‘Civic Capitalism’: locating the new model within the global context

13 March 2014

Tony Payne & Colin Hay - Directors of SPERI

We need to build up more intensive and sophisticated mechanisms of global governance capable of serving as the guiding intelligence of the whole global economy

A new national model of civic capitalism has inevitably to be located and embedded in a global context.  The extent and the complexity of the interdependence that has steadily grown between national economies and societies over the past half-century is such that this is now a truism, albeit one still too easily and too frequently overlooked in national policy debates.  In fact, the kind of civic capitalism we propose would be still-born were it to emerge and be thought of purely at a national level.  ‘Civic capitalism in one country’ is an oxymoron.  Or, put slightly differently, the conditions of existence of civic capitalism are not exclusively, nor perhaps even principally, domestic.  

In the last of this series of posts we turn then to a vital question, one that in effect oversees the whole debate about the possibility of moving forward towards a civic capitalist model of development anywhere.  This is the matter of how we think about, as a means to reconfigure, what is usually called the system of ‘global governance’.  By this we refer simply to the loose mix of arrangements, institutions and rules that now exists at the global level with a view to giving some coherence and order to the diverse mix of policies and approaches to governance being followed across the many different states of the world.

The structures of global governance that we have inherited from the neoliberal era are actually very limited, both in scope and ambition.  For some time the dominant view judged that little more was required than effective rules for managing competition between national economies.  From this perspective, the International Monetary Fund (IMF) provided surveillance of financial risk and maintained the stability of the international financial order; the World Bank offered technical and other support to the development efforts of the poorer countries; and the World Trade Organization (WTO) negotiated an (ostensibly) ever more open global trading regime.  It was also highly significant that the global management and amelioration of climate change has hitherto been pursued within a United Nations framework and has therefore sat outside the responsibilities of this interconnected set of global governance institutions.

That system can hardly be judged a great success today.  Had it performed even the modest task for which it was designed, we would surely not have experienced the financial crisis of 2008-9 and suffered the subsequent Great Recession, and we wouldn’t now be witnessing the lack of progress in both the ongoing WTO trade round and the UN climate change talks.  Clearly, something isn’t working – and, put in these terms, it hasn't been working for a long time.  The fact is that the current neoliberal system of global governance is presently locked in a mode of endemic indecision.  As we have seen, it wasn’t that ambitious in the first place, but it doesn’t seem any longer as if it can strike the deals that are needed to keep even its limited aspirations airborne.  The shifting balance of power amongst the leading states in the world has made things just too complex and of itself necessitates the striking of a new deal.

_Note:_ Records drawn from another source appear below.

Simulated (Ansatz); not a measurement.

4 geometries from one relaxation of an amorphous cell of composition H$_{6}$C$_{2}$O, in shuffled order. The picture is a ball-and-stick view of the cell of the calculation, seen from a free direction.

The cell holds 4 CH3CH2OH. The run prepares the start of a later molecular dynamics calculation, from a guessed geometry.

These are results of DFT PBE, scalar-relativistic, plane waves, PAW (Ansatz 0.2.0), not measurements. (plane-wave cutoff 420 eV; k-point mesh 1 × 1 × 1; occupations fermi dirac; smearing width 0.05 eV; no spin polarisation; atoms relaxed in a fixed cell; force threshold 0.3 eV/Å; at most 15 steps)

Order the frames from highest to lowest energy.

Photo by Clay Banks on Unsplash

In short, we need something better, something more intensive and sophisticated as a system of global governance, something underpinned by a vision of how we want the world to be run, precisely so that citizens in different countries can then decide how they want their political economies to operate on their behalf.  The good news is that we know we can have this, because we have had it before – from 1944 to the beginning of the 1970s.

The key global governance institutions that we highlighted earlier – the IMF, the World Bank and the WTO – were all conceived as part of a vision for the restructuring of the post-Second World War order that was enshrined at the famous Bretton Woods conference of 1944.  All of this is of course well known.  But what is worth reminding ourselves is that the original vision, and indeed the initial working of the system, was much, much richer in aspiration and in practice than the narrower, more limited, successor to Bretton Woods that came into being during the neoliberal hey-day of the 1980s.  Within the academic world this system was famously described by John Ruggie as a form of ‘embedded liberalism’,  by which he meant that a significant measure of liberalism had been safely and securely grounded within the social and political orders of key participant countries.  Within the world of political ideas more generally, it was seen to constitute the underpinning political economy of social democracy.

In a new era characterised by much greater openness and interdependence, we can’t hope to create a new ‘Bretton Woods’ simply by emulating the form taken by a series of bygone institutions.  Many projects and thinkers have tried to do this over many years, and they have all failed.  They have mostly tended to look back, rather than forward, which is actually what we now need to do.  It is possible to begin to design a new package of rules and institutions for better global governance and to infuse that package with a spirit that is akin to that which drove the original Bretton Woods settlement and yet is at the same time firmly post-Bretton Woods in its grasp of changed realities.

In our view, the key question is a straightforward one.  What might such a global hosting system for various new models of civic capitalism look like?  We think it would have to possess the following four characteristics.

First, better global governance does need a renewed and extended vision.  On this front, a great opportunity presents itself.  This is the process already under way at the United Nations whereby the former Millennium Development Goals (MDGs) are being re-worked for the post-2015 era.  Whatever one thinks of the limits and nature of the existing MDGs, they have been hugely influential in setting the tone of global ambition for more than a decade.  After all, no fewer than 150 heads of state signed up to the Millennium Declaration in September 2000.  We need now to take a step further forward along the lines proposed by Sakiko Fukuda-Parr who has identified what she describes as ‘the missing MDG’.  In her view, this should be the goal of seeking to reduce inequality within and between countries.  How apt!  The post-2015 vision for global governance should be, genuinely, to ‘make globalisation more inclusive’ (and hence more global).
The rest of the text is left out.